The mash-up was born. As music software grew more sophisticated and Napster had broken open the floodgates to sharing music, almost anyone could take their favourite music and mash it bluntly together to make a mixtape of high-energy choruses. For every artful DJ or producer along the lines of 2 Many DJs or Akufen who indulged the deeper connotations of such neck-breaking recognition or delved into micro-sampling, there were ten others who went for the gimmick of simply mixing hits together to see what happened.
"...culture is continually
looking to the past for
future inspiration..."
By the early- to mid-2000s, independent artist such as Girl Talk and Dangermouse began using the Internet to release albums composed entirely of instantly recognizable samples, claiming fair use for their collages. Onlookers cringed waiting for lawsuits to pour in, but the recording industry had fundamentally changed with the Internet and controlling music was becoming an increasingly difficult prospect. In any case, copyright and publishing infringement lawsuits are a function of profitability, and many mash-up artists had escaped any damaging prosecution by giving away their music for free. After all, if there is no profit being made from sampled music, and sampled artists had established a precedent of suing for profit, then there was technically nothing to sue for.
As the 2000s wore on and audiences became more technologically inclined through more powerful personal computers and affordable music-creation software, the bottom fell out of the recording industry as listeners sought a more egalitarian relationship with their music. Remix culture took hold as amateur producers tried their own hands at repurposing their favourite tracks, and sampling became a way out of the top-down relationship most music fans had with musicians. Remixing and editing became a freedom worth demanding, an interactive way to engage with an artist.
Twenty-seven years after the first explosion of sampling, the notion of giving away your music for free has taken root, and the permissiveness of sampling has only grown as fans look for a different relationship with music. Fan-generated remix contests, disco edits, free albums, Soundcloud and Bandcamp downloads – recorded music has gone from being the foundational basis of an artist’s profitability to becoming the price of entry into a wide-ranging world of professionalism, a sharable business card.
For all intents and purposes, anyone can sample however much or little they want, as long as no one’s making any money. The ethics of sampling have arrived at this point as a function of left turns dictated by the ups and downs of its profitability and of the evolving technology that has made it more affordable and available. The copyright wall has been breached so many times before that it would almost seem hypocritical to take action.

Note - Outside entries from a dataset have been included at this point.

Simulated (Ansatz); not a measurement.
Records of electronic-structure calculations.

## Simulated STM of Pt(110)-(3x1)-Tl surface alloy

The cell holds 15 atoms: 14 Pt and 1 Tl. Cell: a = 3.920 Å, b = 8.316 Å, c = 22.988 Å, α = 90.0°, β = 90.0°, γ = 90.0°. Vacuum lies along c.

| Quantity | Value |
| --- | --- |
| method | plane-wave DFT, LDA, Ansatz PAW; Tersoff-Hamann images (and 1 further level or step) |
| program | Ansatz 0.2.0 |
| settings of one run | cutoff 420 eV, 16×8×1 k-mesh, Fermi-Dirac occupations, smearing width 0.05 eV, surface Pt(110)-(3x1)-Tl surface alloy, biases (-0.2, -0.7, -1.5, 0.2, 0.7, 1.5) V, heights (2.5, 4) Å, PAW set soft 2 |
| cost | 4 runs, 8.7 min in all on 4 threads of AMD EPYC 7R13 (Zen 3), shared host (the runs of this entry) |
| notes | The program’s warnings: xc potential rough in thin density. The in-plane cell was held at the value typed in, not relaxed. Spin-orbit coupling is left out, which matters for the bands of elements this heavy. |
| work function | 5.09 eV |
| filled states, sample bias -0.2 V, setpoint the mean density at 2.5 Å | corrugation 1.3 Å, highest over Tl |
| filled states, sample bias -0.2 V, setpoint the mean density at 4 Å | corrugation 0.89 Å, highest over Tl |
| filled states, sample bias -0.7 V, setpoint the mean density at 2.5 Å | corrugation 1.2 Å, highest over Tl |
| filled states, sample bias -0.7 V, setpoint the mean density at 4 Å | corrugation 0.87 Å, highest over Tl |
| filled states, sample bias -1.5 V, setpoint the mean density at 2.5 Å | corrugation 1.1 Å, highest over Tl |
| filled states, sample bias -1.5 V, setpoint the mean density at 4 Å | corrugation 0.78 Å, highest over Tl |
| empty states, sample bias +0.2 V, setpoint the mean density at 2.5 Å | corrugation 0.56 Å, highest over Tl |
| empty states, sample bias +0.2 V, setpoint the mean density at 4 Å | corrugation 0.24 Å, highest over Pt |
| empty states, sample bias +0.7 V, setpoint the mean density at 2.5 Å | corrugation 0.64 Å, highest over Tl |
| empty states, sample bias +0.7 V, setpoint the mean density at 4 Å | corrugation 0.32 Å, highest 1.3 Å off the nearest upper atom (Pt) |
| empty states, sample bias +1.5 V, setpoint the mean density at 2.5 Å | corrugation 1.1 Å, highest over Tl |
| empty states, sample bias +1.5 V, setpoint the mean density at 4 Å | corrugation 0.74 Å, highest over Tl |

"...audiences tend to trust
the added context of
recognizable sample
more than they do
an original..."
Original or sampled, much of our music culture is now built upon the idea of re-purposing what already exists. In a general atmosphere where we gauge success by the proliferation and regenerations of a cultural product, audiences tend to trust the added context of recognizable sample more than they do an original. With the advent of Youtube, the culture of sampling has leapfrogged into video as well, where variations of an original work, and here the Harlem Shake is a telling example, vastly outnumber and overshadow any sense of originality. Call it a derivative of Simon Reynold’s Retromania, where culture is continually looking to the past for future inspiration. Like the never-ending run of blockbuster sequels that flood movie theatres every summer because of their built-in profitability, a new context is more reliably acceptable than an original idea.
In retrospect, the groundbreaking use of sampling all those years ago was just a Trojan horse, leading us into the current mainstream culture where everything is easily sampled and depth is construed as elitist. That may sound nihilistic, but few people care. Our ethics have changed along with the acceptance of this re-purposing, and we now hold art forms to different standards.
The creative energy that went into sampling during the 90s turntablism era, arguably the most complex and talent-oriented period in the technique’s trajectory, still applies to some, but those few are the exception to the rule. For the rest, it’s pretty cool if Beyoncé samples Major Lazer’s Pon de Floor only two years after the original was widely heard. Beyoncé fans, like Will.i.am fans, jump onboard for the Beyoncé context, not the credibility of wholly original composition.
Culturally, we’ve arrived at a point where modern producers don’t have to push the window of acceptability any further to sample whatever they want and making a profit – as long as their audience doesn’t hold that standard. Which brings us back to Will.i.am and Arty & Mat Zo. What happens when a top-tier pop producer from the world of major labels begins pilfering electronic music from emerging artists? As a profit model, it’s definitely more lucrative than paying licensing fees. And with the intimidation of a very expensive and drawn-out legal suit that independents can’t afford, chances are whatever settlement is reached will be cheaper than licensing. That’s what Robin Thicke attempted to pull off by offering the estate of Marvin Gaye six figures when they complained. When the estate turned him down, he sued them pre-emptively.
But in the case of a jilted electronic producer with little capital, the reality is that nothing happens. And apart from a cordoned-off fanbase crying foul, the millions who spend money on the frankensample don’t care.